Not How It Used to Be

This weekend, this year’s Worldcon in Kansas City announced the winners of the Hugo Awards – and the results were reported as news in a variety of non-fannish outlets, from the Guardian to Slate.

‘Twas not always thus.  Within the living memory of fandom,* the science-fiction community could carry out its debates and fanfeuds without anyone else caring or even noticing, because in terms of literary respectability, sf was a pariah genre, ranking well below mystery fiction or even westerns.  (Only romance fiction ranked lower on the respectability scale, possibly because it suffered from the added stigma of girliness.)  Newspaper and television reporting on sf conventions was heavy on the “look at these people in their funny costumes” factor and light on “listen to these people talking about everything from literature to politics.”

These days, we can’t count on that comfortable obscurity any more.  Science fiction and fantasy have become dominant storytelling modes in both film and television; mainstream authors are working with science-fictional and fantastic tropes more and more often, and doing a better job of it than they used to – sometimes, they don’t even try to pretend that what they’re writing isn’t sf or fantasy, which is another big change; the President of the USA is a Spider-Man fan who’s been known to engage in lightsaber battles on the White House lawn and to flash the Vulcan salute.

And it’s hard, sometimes, to let go of the habits and defensive reflexes from days gone by, before the geeks and nerds took over the earth.  But we’re fans.  We can adapt.

*Taking, as one does, oneself for a yardstick – I can remember being told by the writer-in-residence instructor of a creative writing class, back in my undergrad days, that I was “wasting my talent” writing science fiction.  (Everybody else in the class was writing “coming of age in the South” stories.  My position on that was that having come of age in the South and survived the experience, I ought to be exempt from having to write – or, for that matter, to read – about it afterward.)

A Trio of Links

The Folger Library is sending Shakespeare’s First Folio on tour.  It’ll be making one stop in each of the fifty states, including Hawaii and Alaska; you can find your state’s Shakespeare stop here.

Also, a reminder for writers who might want to transform lived experience or known history into fiction:  Fiction has to be believable, while reality is under no such constraint.

And finally, an interview with one of the many authors over the decades who have been Carolyn Keene, about writing Nancy Drew novels.  Full disclosure:  I’ve never been Carolyn Keene, but I have been one-half of Victor Appleton.  Twice.  And I can vouch for the truth of this article.

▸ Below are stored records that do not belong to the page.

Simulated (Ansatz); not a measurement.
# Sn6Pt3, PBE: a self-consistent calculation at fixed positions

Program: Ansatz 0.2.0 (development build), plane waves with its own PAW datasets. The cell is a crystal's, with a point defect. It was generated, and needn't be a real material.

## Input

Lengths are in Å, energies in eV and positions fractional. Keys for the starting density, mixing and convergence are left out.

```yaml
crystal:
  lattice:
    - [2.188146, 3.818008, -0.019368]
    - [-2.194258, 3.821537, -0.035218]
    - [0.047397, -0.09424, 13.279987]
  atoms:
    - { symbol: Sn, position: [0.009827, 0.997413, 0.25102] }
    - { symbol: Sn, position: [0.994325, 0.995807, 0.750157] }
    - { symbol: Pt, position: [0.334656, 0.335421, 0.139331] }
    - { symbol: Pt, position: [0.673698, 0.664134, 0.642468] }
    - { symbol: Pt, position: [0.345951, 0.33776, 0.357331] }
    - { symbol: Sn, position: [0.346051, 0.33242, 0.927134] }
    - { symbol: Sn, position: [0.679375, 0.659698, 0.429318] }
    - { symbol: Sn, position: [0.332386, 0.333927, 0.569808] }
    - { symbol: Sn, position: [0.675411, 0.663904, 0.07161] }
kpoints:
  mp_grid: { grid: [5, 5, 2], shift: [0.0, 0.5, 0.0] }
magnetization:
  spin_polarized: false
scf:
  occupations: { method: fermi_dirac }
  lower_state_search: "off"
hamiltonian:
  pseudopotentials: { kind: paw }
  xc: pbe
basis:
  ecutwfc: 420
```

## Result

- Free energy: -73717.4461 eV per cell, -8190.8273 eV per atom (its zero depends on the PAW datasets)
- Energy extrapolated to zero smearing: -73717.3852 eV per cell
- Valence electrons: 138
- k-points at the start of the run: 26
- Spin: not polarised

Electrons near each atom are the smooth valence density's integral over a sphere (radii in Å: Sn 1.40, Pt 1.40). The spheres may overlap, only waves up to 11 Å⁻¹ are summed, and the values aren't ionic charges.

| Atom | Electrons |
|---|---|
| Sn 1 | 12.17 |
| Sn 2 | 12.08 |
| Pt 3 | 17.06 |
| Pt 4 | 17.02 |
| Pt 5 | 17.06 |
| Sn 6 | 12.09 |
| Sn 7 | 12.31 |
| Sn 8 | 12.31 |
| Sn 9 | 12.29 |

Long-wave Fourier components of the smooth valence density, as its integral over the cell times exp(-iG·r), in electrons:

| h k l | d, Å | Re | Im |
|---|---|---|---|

My only beef is with the interviewer and/or the editor on the Slate end of things, who persist in referring to the author as a “ghostwriter.”  She was not – and doesn’t call herself one.  A ghostwriter is writing under the name of, and in the persona of, an actual person who is the purported author of the book.  Sometimes this is a flagrant pretense, but sometimes it’s for a good reason – if, for example, the “author” has an important or interesting story to tell, but absolutely no writing chops whatsoever.

At any rate, a writer for the Nancy Drew books, or the Tom Swift books, or any of a number of syndicated properties, is not a ghost writer.  The proper term for what they’re doing is writing under a house name – so-called because the name “Carolyn Keene” or “Victor Appleton” or whatever is owned by the publishing house, not by the writer of a particular book.  Which is how I can have in my personal library a Tom Swift hardcover from the mid-1920’s that used to belong to my father, and a couple of Tom Swift paperbacks from the early 1990’s that were co-authored by me and Jim Macdonald.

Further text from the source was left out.